Aultmore Distilery, known locally as “a nip of the buckie road”, was founded in 1896 by Alexander Edward. It is located in the Speyside region of Scotland and today it is owned by Dewar’s.
Uneasy Beginnings for Aultmore Distillery
Edward already had experience with distilling, having owned the Benrinnes Distillery and later buying Oban in 1898 as well. Aultmore Distillery was his next adventure.
It would seem times were good for Edward and his burgeoning Whisky empire. However, in December of 1898, his empire would crumble, along with many other Whisky enterprises.
Due to the Pattison Crash Aultmore was forced to close. Leading up to this moment in history there had been a growing demand for Whisky. With the crash, however, demand reduced and it became a difficult economy for many distilleries.
Aultmore was one such distillery and shut its doors until 1903. Its reopened but was once again forced into closure a mere decade later, when the First World War resulted in barley shortages.
This meant that Whisky production was more or less halted completely and Aultmore once again had to shut its doors.
It was not the only distillery to do this and many did not reopen after the war, but Aultmore was one of the lucky ones that did.
New Owners and an Eco-Friendly Outlook at the Aultmore Distillery
In 1923 the distillery was sold to John Dewar & Sons but it only remained with the company for two years. After this it was sold again to Distillers Company Ltd., who later became Diageo.
Whilst under Diageo’s guidance the distillery became one of only two that decided to turn the waste products from the distillation process, including pot ale and draff, into cattle feed.
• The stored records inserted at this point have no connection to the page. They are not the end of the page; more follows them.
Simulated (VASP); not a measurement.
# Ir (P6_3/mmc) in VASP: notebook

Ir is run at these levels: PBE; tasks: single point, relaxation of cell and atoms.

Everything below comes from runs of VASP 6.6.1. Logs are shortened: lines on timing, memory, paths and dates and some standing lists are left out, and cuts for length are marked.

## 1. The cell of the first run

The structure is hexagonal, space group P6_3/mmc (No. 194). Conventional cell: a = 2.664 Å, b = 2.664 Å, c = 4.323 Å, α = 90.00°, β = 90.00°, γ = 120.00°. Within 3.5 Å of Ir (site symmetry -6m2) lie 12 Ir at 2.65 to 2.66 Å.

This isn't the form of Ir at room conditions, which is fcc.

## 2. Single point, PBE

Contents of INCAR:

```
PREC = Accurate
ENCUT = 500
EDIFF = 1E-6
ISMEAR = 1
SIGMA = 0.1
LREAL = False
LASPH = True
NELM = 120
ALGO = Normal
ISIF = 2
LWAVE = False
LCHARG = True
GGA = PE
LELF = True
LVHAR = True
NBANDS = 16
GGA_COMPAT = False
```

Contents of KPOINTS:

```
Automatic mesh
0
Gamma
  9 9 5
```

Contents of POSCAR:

Times looked good for Aultmore Distillery and they survived and few more ups and downs within the industry over the next few decades.
It was eventually sold once more to Bacardi, who bought several other distilleries that had historically belonged to Dewar’s. Rumour has it that Aultmore produces such fine malt for blending that the company would not accept any deal that didn’t include the distillery.
Today it is thriving and has recently been included as part of Dewar’s Malts Within collection.